What is Forex Trading?
Foreign exchange refers to the exchange of currencies for reasons such as trade or business. The forex market is the largest financial market in the world, and its large trading volume allows speculators and retail traders to take advantage of trading opportunities daily.
There are various ways of executing forex trades such as spot trading on brokerage platforms. In foreign exchange trading, the currencies are traded in pairs, and you have to buy one currency and sell the other simultaneously. This means you have to analyze the charts and form a bias about the movement of price in the future.
FX trading allows retail traders to profit from the currency markets by taking short-term or long-term trades once they’ve established the most likely market direction. The currency prices move due to exchange rate fluctuations and changes in supply and demand. If you believe that a currency’s value will increase, you can buy that currency and sell a weaker currency simultaneously.
What is Futures Trading?
The futures market allows investors and traders to buy and sell futures contracts that are delivered on a specified date in the future. Futures contracts typically are traded on organized exchanges that set standardized terms for the contract. The presence of exchanges increases liquidity since more people can now trade standardized contracts. As the name suggests, these contracts are fulfilled at a set date in the future.
Popular futures exchanges are;
- The New York Mercantile Exchange (NYMEX)
- The Chicago Mercantile Exchange (CME)
- The Chicago Board of Trade (CBoT)
- The Cboe Options Exchange (Cboe)
- The Minneapolis Grain Exchange.
These exchanges allow traders to purchase contracts relating to different assets, including commodities and forex. Therefore, futures trading is a system of trading and not an asset class. This means you can also trade currencies through futures contracts, but the terms are different from regular spot trading conditions.
3 Differences Between Forex and Futures
1 Time of Exchange
In the futures market, the currency pair is exchanged on the delivery date, which is usually in the distant future.
In the spot forex markets, currency exchange occurs at the point of executing the trade.
2 Expiration Date
Futures contracts have expiration dates. This means for you to hold on to your contracts, you have to roll them over to the next month.

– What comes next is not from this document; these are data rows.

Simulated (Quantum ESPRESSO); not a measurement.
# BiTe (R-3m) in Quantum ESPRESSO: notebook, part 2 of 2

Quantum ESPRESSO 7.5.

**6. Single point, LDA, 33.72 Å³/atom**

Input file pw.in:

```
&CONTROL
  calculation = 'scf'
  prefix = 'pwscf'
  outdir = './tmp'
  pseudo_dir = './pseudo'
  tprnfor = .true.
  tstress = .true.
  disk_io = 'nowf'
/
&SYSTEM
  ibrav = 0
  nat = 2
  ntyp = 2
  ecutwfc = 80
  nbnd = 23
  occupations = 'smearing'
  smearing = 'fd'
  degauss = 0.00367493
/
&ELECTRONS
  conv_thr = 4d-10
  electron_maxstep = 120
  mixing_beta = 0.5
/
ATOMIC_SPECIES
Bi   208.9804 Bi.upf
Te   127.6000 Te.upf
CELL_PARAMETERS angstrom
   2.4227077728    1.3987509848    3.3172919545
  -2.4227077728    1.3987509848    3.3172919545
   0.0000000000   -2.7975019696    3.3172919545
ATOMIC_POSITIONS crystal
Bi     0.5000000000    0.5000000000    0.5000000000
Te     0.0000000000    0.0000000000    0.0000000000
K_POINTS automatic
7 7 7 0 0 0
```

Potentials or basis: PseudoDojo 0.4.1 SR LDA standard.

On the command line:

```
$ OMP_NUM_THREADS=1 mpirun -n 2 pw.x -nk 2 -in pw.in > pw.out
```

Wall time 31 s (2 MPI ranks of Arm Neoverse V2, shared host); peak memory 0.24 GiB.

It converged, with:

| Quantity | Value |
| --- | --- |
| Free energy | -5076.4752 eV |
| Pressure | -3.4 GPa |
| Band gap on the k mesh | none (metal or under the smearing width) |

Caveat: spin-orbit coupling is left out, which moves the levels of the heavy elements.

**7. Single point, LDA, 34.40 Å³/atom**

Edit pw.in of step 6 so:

Spot forex trades have no expiration dates, and you can hold your position for as long as your margin will allow.
3 Trading Fees
While trading futures, there are no spreads, but you will be required to pay a commission for your trade. The commissions you pay can vary based on the futures brokerage house. But no matter what commissions you pay, the fees are significantly lower than trading the spot forex markets.
Forex spot trading charges both spreads and commissions. Spread is the difference between the bid and ask price of a currency pair.
Similarity Between Forex and Futures
The main similarity between forex and futures is when the trading price is determined. In both markets, the price at which currencies are exchanged is determined at the point of exchange.
Forex Vs. Futures: How to Trade
How to Trade Forex
Forex trading can be done on most regulated brokers, and here are 5 steps to get you started;
- Open a Trading Account: To trade forex, you need to open a brokerage account. You can use a live or demo account, depending on your level of expertise.
- Choose an Asset: While choosing a currency to trade, make sure that you learn about the factors that affect its supply and demand.
- Carry Out Analysis: You can buy or sell based on the results of your analysis and research.
- Manage Your Risk: While trading any pair, you need to manage your risk and use proper risk management strategies.
How to Trade Futures
If you want to trade futures contracts, here are 5 steps to get you started;
- Open a CFD trading account on a regulated exchange platform.
- Pick a futures market to trade: You can trade a variety of currencies and commodities through futures contracts.
- Decide whether to go long or short
- Set your trade management parameters.